Book Cover via Amazon.com |
Opinion
I started following WB Welch on Twitter a few months ago, and I’ve enjoyed her tweets. I’ve seen excerpts of this book in bits in her Tweets, and then one night she got on Twitter and read some of it for us all in a live stream. So trust me, I was pumped for this book.
Here comes a full disclosure. WB Welsh had a Twitter Give-a-way that was not for her book, but rather just a follower give away, and I won. She did me a kindness that has lasted me all winter. She sent me an Orange Spice candle, a bag of coffee and words so kind it matched the coffee in how it made me feel. The very least I can do something for her and all I can do is read her book. However, I’m determined to do more than just read a book, and I wanted to be sure I gave her a full an honest review, no punches pulled, as I do anyone, so that is what I am going to do here. I think she earned my best and most honest take on her story.

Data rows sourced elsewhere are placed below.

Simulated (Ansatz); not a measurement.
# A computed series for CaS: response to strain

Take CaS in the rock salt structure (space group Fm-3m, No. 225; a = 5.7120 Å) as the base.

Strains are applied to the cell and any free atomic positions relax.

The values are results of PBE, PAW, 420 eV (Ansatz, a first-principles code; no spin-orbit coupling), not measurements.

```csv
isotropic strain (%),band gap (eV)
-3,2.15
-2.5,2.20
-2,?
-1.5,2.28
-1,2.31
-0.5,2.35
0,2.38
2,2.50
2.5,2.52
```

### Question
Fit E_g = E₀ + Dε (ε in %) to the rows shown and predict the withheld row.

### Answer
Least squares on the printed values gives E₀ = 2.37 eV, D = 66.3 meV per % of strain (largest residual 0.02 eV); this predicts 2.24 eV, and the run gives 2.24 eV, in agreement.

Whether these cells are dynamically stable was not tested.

“Blood Drops” is, is a collection of short horror stories. As most of you who have been following me for some time now, I love short stories, and I tend to read much horror as of late, even if I am a big ol’ ‘Fraidy cat book reviewer who has far too active of imagination for this level of terror. “Blood Drops” however is pretty perfect for my wheelhouse on what I’d pick up for myself. It’s also on Kindle Unlimited, but if you wish to purchase a copy, it is on sale in an eBook for $2.99 which is very inexpensive.
My first impressions of the book are that the cover has an understated but classy and very relevant tone to it. This isn’t terrifying to be terrifying; It’s just right given what you will be reading. When I opened the book, WB gets right to the point. The first story specifically was a sizzler to the mind. Moreover, though I knew it was a horror collection, I was surprised by the twist of the first story. Thus I wanted to read more.
This is the part of the review where I go into critiques, and let’s start with one from my “Story Structure, Foundation and Presentation” part of scoring. Short stories are meant to be short and to the point, which is done well here. The only big thing I would have asked for is a bit more spacing between the paragraphs just for ease of eyes, but that’s about it. It honestly would have tweaked the book up a small notch and made it that much more beautiful to the eyes.
My next critique comes in the “Lost in Translation” portion of my scoring. I need to do more research on horrific figures in history because there was one story referring to historical data and some of the names that were dropped I did not know. I had to look them up, and then found out the horror rich nightmare fuel that went into some of these stories. I’m not sure if I’m better or worse for it, but it did scare me. This is a critique because I had to research it, so if you’re not familiar with some of these names don’t feel bad, I wasn’t either. It’s not going to ruin your story if you do not know who is being referenced, but it might make it more terrifying if you do.
Let me go into the positives that I enjoyed about the book. First among them, if WB hasn’t taken her Editor out for a steak dinner and wine, WB needs to get on that. This is a clean and well-edited book, with perfect e-book margins, gorgeous indentations, excellent grammar, spelling, and prose. I’m not just saying this because I like her as a writer, I’m saying this as an enthusiast of beautiful edited and compiled books. Sometimes short stories do not get the love they deserve in the editing process because they are rushed at times. That isn’t what happened here, and it shows. “Blood Drops” was given affection and love so the reader can enjoy it.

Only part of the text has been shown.